Felony of the Week: City of Silver

This week’s Felony of the Week is City of Silver, by Annamaria Alfieri, a historical novel set in a place and time you haven’t visited before.

Historical mysteries are always popular, but, as with foreign mysteries and the shifting appeal of various locales, readers tend to gravitate toward one period and then, perhaps, another. Well, that’s not entirely true: Victorian London is an evergreen – some combo, perhaps, of the fog, the relative familiarity, and the lingering ghost of Mr. Holmes. In the mid-90s, Ellis Peters’ “Brother Cadfael” series was reissued, after some time out of print, kicking off a passion for medieval settings that lasted for a number of years.

“Ancient World” mysteries also had a good run, headlined by books by Lindsay Davis and Steven Saylor. And mysteries set in World War II tend to be popular, if only because Nazis make such satisfying villains.

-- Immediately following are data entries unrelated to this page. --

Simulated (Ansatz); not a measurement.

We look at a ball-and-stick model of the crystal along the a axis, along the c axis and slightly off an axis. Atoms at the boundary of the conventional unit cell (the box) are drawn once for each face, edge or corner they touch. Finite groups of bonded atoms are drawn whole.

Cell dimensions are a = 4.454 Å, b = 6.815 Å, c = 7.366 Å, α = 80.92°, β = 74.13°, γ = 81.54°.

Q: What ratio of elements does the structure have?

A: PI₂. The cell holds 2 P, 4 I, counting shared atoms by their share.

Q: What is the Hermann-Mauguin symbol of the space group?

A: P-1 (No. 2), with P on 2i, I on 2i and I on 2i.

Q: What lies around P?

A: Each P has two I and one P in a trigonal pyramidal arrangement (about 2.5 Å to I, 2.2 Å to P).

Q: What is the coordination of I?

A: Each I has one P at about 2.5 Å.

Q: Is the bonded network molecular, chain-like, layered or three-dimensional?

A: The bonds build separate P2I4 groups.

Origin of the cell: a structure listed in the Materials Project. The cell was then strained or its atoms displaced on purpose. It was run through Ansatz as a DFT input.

Many of these books have been terrific. But because of their tendency to travel in packs, they have suffered sometimes – from a reader’s perspective – from a certain sameness. One peasoup-fog is remarkably like the next.

And then came City of Silver, with a hot South American sun burning through that fog. South America? As mystery readers, we barely knew the continent existed! To find it stuffed with intrigue and betrayals and schemes was just pure delight. But the purest pleasure, for me, was in discovering that the setting, in the 17th-century city of Potosi, was absolute fact: Potosi – deep in the mountains of what then was Peru and is now Bolivia – was at one time the wealthiest city in the world. (You may be less easily astonished than I, but that fact made me fall off my chair: A city I had never heard of was the largest in the Western Hemisphere? Was richer than Venice, than London, than Amsterdam?) Credit for both the size and the wealth goes to the region’s silver mines, which essentially formed the (far-flung) heart of Spain’s treasury. Of course, where there’s wealth, there is corruption, and where there’s corruption . . . my friend, that’s where there’s scope for great mystery fiction. At the center of the story is a rivalry between the Spanish government and the Church, in the person of one formidable, middle-aged nun. And at the center of the reading-pleasure is how utterly unfamiliar this story is. As a bookseller, I rarely got the chance to be surprised. City of Silver surprised me over and over again, and what a delight that was.